A uniform distribution is a fundamental concept in probability and statistics. It involves a probability distribution where all outcomes are equally likely to occur. In the context of the exercise, both random variables, \(U_1\) and \(U_2\), follow a uniform distribution over the interval \([0, a]\). This means any value within this range is just as probable as any other.

The formula for the probability density function (PDF) of a uniform distribution over \([0, a]\) is given by:

• \( f(x) = \frac{1}{a} \) for \(0 \leq x \leq a\)

This highlights the constant probability across the interval. In simpler terms, because \(U_1\) and \(U_2\) are uniformly distributed, finding probabilities is often about determining the area under a flat 'curve', reflecting equal likelihood.

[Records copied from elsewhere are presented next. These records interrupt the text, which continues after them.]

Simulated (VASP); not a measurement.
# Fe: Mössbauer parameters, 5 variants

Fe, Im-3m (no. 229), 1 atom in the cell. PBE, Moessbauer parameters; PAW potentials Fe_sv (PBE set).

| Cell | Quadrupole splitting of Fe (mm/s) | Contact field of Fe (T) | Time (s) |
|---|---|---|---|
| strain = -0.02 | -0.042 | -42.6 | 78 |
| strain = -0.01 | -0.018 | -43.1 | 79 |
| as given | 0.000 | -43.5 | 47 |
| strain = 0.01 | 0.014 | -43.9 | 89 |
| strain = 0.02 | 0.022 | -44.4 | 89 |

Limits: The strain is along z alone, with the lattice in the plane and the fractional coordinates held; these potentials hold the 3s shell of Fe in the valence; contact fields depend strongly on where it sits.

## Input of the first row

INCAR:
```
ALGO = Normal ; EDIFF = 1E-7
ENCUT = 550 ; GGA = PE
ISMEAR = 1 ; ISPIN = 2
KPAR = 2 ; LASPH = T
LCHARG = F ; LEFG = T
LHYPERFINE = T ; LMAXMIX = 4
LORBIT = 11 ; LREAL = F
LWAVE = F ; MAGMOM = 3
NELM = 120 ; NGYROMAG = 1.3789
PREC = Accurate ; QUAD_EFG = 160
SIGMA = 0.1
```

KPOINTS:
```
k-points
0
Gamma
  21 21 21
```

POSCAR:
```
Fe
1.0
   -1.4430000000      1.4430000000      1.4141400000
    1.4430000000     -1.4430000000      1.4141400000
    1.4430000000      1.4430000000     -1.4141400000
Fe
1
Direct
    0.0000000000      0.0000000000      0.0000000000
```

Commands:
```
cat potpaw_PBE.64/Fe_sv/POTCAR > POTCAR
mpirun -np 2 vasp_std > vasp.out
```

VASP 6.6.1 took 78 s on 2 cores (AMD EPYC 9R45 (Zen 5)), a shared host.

Understanding this helps when expanding to joint distributions, where combinations of variables come into play, like finding probability expressions for \(V = \min\{U_1, U_2\}\) and \(Z = \max\{U_1, U_2\}\).

Random variables are considered independent when the outcome of one variable does not affect the outcome of the other. This is crucial when you are dealing with joint distributions, as it simplifies probability calculations significantly.

For \(U_1\) and \(U_2\), being independent implies that:

• The probability of both events happening is the product of their probabilities: \(\mathrm{P}(U_1 \leq t) \times \mathrm{P}(U_2 \leq t)\).
• The joint probability of \(U_1\) and \(U_2\) lying within a certain region, like \([0, t]\), simplifies to their individual probabilities multiplied together.

In the given exercise, this characteristic allows us to calculate \(\mathrm{P}(U_1 \leq t, U_2 \leq t)\) as \(\left(\frac{t}{a}\right)^2\). This is because each variable independently can take values between \(0\) and \(t\), with genuine uniformity governed by the interval \([0, a]\).

Independence is a powerful simplifier. It helps by turning what could be a more complex joint probability problem into a sequence of simpler calculations that can be solved using multiplication.

Calculating probabilities for various events involves using the foundational concepts we've discussed. Specifically, with the exercise at hand, we need to understand how to compute the probability of combined events, particularly using the minimum and maximum of two random variables.

To find the probability \(\mathrm{P}(V \leq s, Z \leq t)\), we employ the understanding of joint probability spaces and subtract out the undesired area. For our particular function, this involves:

• First calculating the probability that both \(U_1\) and \(U_2\) are below or equal to \(t\), which was reasoned as \(\frac{t^2}{a^2}\).
• Then, understanding the portion where both exceed \(s\) is \(\frac{(t-s)^2}{a^2}\).
• Finally, subtracting the unwanted probability from the total, yielding the formula \[ \frac{t^2 - (t-s)^2}{a^2} \].

This subtraction reflects removing areas of the probability space where neither \(U_1\) nor \(U_2\) meet the condition \(V \leq s\). This mathematical maneuver echoes logical reasoning about the likelihood of events and reaffirms the power of independence and uniformity in calculating joint probabilities.